The Myth of Comprehensive Data

“What about using Twitter sentiment?”

That suggestion came to me from someone at a recent Data Science DC meetup, after I’d given a short talk on assessing risks of mass atrocities for the Early Warning Project, and as the next speaker started his presentation on predicting social unrest. I had devoted the first half of my presentation to a digression of sorts, talking about how the persistent scarcity of relevant public data still makes it impossible to produce global forecasts of rare political crises—things like coups, insurgencies, regime breakdowns, and mass atrocities—that are as sharp and dynamic as we would like.

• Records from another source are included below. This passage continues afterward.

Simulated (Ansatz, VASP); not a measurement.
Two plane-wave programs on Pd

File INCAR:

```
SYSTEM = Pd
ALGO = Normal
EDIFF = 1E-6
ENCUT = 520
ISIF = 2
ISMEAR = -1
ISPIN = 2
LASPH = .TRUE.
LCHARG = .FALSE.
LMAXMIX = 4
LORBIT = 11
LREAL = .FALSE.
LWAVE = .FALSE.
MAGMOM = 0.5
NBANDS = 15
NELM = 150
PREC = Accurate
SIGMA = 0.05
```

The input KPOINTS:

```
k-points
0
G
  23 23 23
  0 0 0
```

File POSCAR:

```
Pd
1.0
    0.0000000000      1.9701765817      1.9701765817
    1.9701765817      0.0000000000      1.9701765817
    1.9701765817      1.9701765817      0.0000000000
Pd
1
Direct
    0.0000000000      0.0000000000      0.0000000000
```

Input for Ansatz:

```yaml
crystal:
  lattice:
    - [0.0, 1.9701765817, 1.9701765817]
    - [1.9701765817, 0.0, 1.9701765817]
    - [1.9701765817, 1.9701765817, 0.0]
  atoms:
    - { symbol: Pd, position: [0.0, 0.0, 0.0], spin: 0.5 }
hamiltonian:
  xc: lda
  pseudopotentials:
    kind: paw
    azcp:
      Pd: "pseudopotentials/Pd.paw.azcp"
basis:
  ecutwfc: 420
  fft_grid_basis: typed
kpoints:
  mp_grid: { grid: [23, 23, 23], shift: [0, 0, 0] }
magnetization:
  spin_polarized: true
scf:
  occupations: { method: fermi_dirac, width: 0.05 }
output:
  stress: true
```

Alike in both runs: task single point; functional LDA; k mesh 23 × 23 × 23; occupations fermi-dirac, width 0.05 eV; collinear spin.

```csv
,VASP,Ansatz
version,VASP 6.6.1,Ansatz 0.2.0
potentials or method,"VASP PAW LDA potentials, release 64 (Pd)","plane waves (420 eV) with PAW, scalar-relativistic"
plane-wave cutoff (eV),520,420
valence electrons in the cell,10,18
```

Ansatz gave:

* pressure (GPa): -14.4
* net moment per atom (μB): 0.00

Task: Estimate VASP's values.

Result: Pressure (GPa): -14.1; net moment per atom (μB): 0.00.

The meetup wasn’t the first time I’d heard that suggestion, and I think all of the well-intentioned people who have made it to me have believed that data derived from Twitter would escape or overcome those constraints. In fact, the Twitter stream embodies them. Over the past two decades, technological, economic, and political changes have produced an astonishing surge in the amount of information available from and about the world, but that surge has not occurred evenly around the globe.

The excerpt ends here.